I would like to acknowledge the traditional owners of this land upon which these photos were taken, that of the Anangu people. I would also like to pay my respects to those past and present.
The 'Red Centre' of Australia is, in my opinion, one of the most underrated places in this country. People frequently hop on planes to Cairns, Melbourne or Perth but rarely do I see Australians travelling to Uluru. Maybe it's because I hang around hardcore city dwellers.

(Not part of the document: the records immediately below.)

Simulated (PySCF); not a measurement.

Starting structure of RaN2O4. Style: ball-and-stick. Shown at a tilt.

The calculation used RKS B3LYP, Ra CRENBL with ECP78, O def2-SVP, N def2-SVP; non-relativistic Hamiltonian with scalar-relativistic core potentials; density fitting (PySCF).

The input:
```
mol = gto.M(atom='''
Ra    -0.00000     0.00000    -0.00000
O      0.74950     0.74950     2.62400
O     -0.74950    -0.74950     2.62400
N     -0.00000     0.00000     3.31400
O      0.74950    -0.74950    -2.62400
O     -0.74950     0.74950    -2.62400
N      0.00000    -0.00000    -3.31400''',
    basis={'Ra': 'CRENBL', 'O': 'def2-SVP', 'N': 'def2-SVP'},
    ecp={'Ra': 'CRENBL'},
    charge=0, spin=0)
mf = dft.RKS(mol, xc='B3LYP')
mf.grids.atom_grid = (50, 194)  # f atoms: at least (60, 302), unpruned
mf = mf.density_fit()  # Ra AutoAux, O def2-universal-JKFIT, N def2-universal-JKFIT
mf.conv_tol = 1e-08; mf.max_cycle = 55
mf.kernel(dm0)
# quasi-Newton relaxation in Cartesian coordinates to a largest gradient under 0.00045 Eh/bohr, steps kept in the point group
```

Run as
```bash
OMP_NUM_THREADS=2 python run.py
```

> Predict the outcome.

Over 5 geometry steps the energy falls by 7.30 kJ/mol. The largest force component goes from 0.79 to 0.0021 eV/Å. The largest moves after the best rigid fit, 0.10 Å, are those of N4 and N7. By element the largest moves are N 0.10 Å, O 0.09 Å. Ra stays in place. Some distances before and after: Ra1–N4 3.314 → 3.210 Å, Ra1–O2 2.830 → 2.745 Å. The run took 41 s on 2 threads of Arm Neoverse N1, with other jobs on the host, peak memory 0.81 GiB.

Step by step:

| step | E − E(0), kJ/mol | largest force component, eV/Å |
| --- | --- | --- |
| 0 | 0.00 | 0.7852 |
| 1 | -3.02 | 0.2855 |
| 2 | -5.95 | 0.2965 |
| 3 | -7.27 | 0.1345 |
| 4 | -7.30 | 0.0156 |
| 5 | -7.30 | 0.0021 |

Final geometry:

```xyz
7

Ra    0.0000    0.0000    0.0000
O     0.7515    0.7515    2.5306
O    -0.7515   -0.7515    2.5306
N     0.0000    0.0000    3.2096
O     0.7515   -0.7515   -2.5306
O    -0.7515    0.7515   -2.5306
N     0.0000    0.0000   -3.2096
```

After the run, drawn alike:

Uluru (or Ayers Rock) is situated in the Northern Territory away from the chaotic screams of the major cities. I previously never got the hype of the big red rock until I laid my own eyes on it - indeed it was awe-inspiring ... majestic. Probably the least commercial place I have ever been to, everything there oozes a quiet spirituality. At home, I would have never hesitated to suffocate the nearest creepy crawly with my deodorant. But here, I do not dare to kill a fly (although they are a pain in the backside when they swarm around your eyeballs).
On top of that, the stars seemed to have aligned on this trip - Valentines Day, Chinese Valentines day, full moon on the lunar calendar and sensational weather. Coincidence or fate? Either way, we were very blessed.
The Indigenous Australians believe in sustainable living, in other words, surviving off the land for food, water and shelter. According to their traditional stories (the Mala story in particular), every crevice, cave and waterhole which make up Uluru was created for a reason. Every game they kill, plant they pick and seeds they sow serve a particular purpose. Because of this cultural relevance, my fellow travelers and I had to be extra careful about where we tread, what we collect and even the whereabouts to take our shameless selfies.